Requesting the resignation of Ottavio Cinquanta from the presidency of the International Skating Union
Tim Wood, world champion and Olympic silver medalist
Bill Fauver, five-time U.S. pairs silver medalist
Tim Gerber, ice skating technical specialist
Monica Friedlander, journalist
with Dick Button
We, the undersigned, respectfully request that Ottavio Cinquanta resign from his post as president of the International Skating Union (ISU) in light of the severe damage he is inflicting on the sport of figure skating.
During his tenure as head of the ISU, Mr. Cinquanta has presided over the most dramatic decline in the popularity of figure in the sport’s history. It is time for him to resign. Here are some of the reasons for this request:
• According to the ISU’s own constitution, Cinquanta’s term was supposed to end in June of this year due to an age requirement that would have made him ineligible for reelection. The extension of his term, which he requested and obtained last year, is unprecedented and undemocratic.
• Mr. Cinquanta is a speed skater who, by his own admission, does not understand figure skating, and in fact shows no appreciation for its artistic side. Nevertheless, he has made radical changes to the sport that have profoundly changed figure skating for the worse, increased corruption in judging, and dramatically reduced the sport’s popularity.
• Mr. Cinquanta wants figure skating to be less artistic and more technical and quantifiable, snubbing the very qualities that made figure skating unique and popular: its unique mix of athleticism and artistry. Figure skating has no purpose or audience without its two facets coexisting side by side.
• One of Mr. Cinquanta's most notorious changes was the introduction of anonymous judging, which encourages fraud and eliminates accountability. Mr. Cinquanta undertook this action in response to the 2002 Olympic pair skating scandal, which he used as a pretext to overturn the century-old judging system with one in which cheating takes place more often than ever before. Moreoever, the scoring is so convoluted as to not be understood or challenged.
• The new system has resulted in more political and reputation-based judging than ever before, with skaters being held up, resulting in scandal after scandal. The worst judging scandal occurred at this year’s Olympic Games in Sochi, Russia, where the results of the ladies' competition and composition of the judging panel have been the subject of great controversy. So far Mr. Cinquanta has chosen to overlook not only a petition signed by two million people requesting an inquiry into this matter, but also an official protest from the South Korean Olympic and skating federations. The protest had been covered in the world press, yet Mr. Cinquanta stated in an interview with the Chicago Tribune that he had not even heard about it. That statement alone is a slap in the face of the sport over which he presides.
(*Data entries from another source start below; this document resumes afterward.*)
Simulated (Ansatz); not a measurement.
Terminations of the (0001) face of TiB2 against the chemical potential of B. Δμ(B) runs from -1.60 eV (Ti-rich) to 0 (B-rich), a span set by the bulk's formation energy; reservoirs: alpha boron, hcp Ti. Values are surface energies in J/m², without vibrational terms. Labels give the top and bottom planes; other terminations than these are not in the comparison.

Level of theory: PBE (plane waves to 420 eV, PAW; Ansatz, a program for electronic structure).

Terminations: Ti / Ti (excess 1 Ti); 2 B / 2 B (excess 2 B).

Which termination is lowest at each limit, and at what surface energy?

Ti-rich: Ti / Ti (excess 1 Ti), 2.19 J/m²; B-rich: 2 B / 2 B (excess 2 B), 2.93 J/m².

• On March 25 of this year, Mr. Cinquanta sent a letter to the ISU representatives in which he proposed yet another series of radical and irrational changes. Most notable among these is his request to abolish the popular short program from figure skating competition. If this proposal were to pass, it would destroy a beloved half-century-old tradition that never caused any controversy and would devastate the sport both financially and in terms of its appeal to fans. At the same time, he wants to retain the most egregious change he implemented: anonymous judging.
As long as Mr. Cinquanta remains in office, figure skating remains mired in incompetence and corruption. Fans are deserting the sport in droves, competitions are often held in near-empty arenas, most shows have folded, TV ratings crashed, the once-thriving professional scene has disappeared, and the sport fails to produce stars to inspire the young and attract fans. In short the financial viability of the sport is at severe risk.
For the love of figure skating, Mr. Cinquanta needs to resign and allow figure skating to be led by an expert in this sport. After so many years of failure, Mr. Cinquanta needs to finally help the sport — by leaving it.